Any one who joined a left wing organisation and committed themselves to
political activity could say goodbye to the hopes of a career, and faced
victimisation.
Wohlforth and many of his white middle class comrades identified with the
struggles of the most oppressed sections of American society, the Negroes and
the Hispanics in the ghettos of New York and other cities. One of the most
interesting sections of his book is the account of the work of the Workers
League and their concentration on community work among the youths in the
ghettos:
"Some 350 youth attended the Founding Conference of the Young Socialists [the
youth section of the Workers League] in the spring of 1973. Eight of the sixteen
youths elected to the National Committee were black or Puerto Rican. Our largest
youth conference was held in New York City in May 1974 ... it had an attendance
of 550 youth. The YS, at its height, had a membership that fluctuated between
500 and 700."
Wohlforth claims: "With the possible exception of the Communist Party, I do
not believe any socialist group ever built a youth movement of our size with
such an overwhelmingly minority composition."
By this time, the seventies, Wohlforth had already twenty years of political
activity behind him. Although his first adherence was to the Independent
Socialist League, Wohlforth broke with Shachtman and the ISL when they moved to
the right to merge with the Socialist Party. Wohlforth and a minority broke with
Shachtman and eventually joined the orthodox Trotskyist Socialist Workers Party
of J.P. Cannon and Farrell Dobbs. However, dismayed by their uncritical
support of Castro in Cuba and their rapprochement with the "Pabloites" in the
Fourth International and what he considered their accommodation to Stalinism,
Wohlforth and a minority in the SWP soon found themselves in a factional
alliance with Healy’s group in Britain and Lambert’s Parti Communiste
Intemationaliste in France, who had split from the Pabloite International to
form the International Committee for the Fourth International. Expelled from the
SWP in 1964, Wohlforth and his comrades, all nine of them, called themselves the
American Committee for the Fourth International but later changed their name to
the Workers League and affiliated it to Healy’s ICFI. From all accounts they
threw themselves into a round of hectic activity and the original nine
eventually grew to over 200 by 1970 with, as mentioned above, a youth
organisation of 500-700, and by 1973 they claimed a circulation of 20,000 for
their Bulletin. For such a small organisation this implies a tremendous
commitment of 24-hour, seven-day activity.
This hyperactivity mirrored the situation in the British and French sections
of the Healy-Lambert International as many comrades in Britain can testify.
Combined with the conviction that the final revolutionary crisis of capitalism
was imminent and that only our little groups could provide the necessary
leadership to the working class it meant that we were working against time.
Meanwhile, in the real world outside, the workers we were trying to reach had
been depoliticised by the long post-war boom and ignored our existence.
Wohlforth writes: "As time went by our views clashed increasingly with
comrades’ experiences in the real world. How did we explain this to the members?
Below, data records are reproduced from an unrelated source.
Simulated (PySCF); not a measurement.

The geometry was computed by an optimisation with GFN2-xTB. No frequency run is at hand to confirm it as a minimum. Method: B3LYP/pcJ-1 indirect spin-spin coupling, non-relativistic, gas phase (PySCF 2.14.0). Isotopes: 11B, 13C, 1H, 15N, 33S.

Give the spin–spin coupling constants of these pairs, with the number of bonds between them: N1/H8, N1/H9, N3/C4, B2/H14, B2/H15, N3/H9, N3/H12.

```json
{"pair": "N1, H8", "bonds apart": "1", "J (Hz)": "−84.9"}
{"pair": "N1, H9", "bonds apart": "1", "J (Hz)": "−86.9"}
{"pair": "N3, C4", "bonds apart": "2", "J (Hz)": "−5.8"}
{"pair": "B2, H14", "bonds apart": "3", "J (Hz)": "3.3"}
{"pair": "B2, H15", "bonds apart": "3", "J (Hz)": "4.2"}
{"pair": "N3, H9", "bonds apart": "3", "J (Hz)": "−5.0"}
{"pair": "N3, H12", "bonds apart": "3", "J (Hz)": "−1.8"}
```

Since the ever-deepening crisis was taken as given, we did not see the problems
of our organization as objectively based. We could not simply recognize
that we were having difficulties because the times were not quite as grim as we
painted them.... We thought our problems were subjectively rooted. We
believed that the crisis had gotten so deep that the middle classes (for
Marxists, the ’petty bourgeoisie’) were in retreat. Therefore our own cadres,
which were of middle-class origins, were resisting reaching out to the young
workers, whom the ever-deepening crisis was radicalizing.... We were thus seeing
a ’class struggle’ within the Workers League as the majority fought the
middle-class element’s resistance to reaching out to the ever more receptive
workers. As we increased the pace of our activities, we stepped up the internal
struggle within the organization. Each branch meeting was dominated by attacks
against comrades who failed to sell sufficient tickets to an event or sell
papers, or who failed in some other fashion. The comrades were forced to confess
their own middle-class weaknesses, even their purported hostility to the working
class and to the party. A physically exhausted membership found itself under
continuous attack. Believing in the party and our ideals as we all did, each of
us became preoccupied with our own internal demons. These kept most of us, at
least for a while, from questioning the party’s perspectives. It was, as I can
now see clearly, a highly effective method of brainwashing and thought control.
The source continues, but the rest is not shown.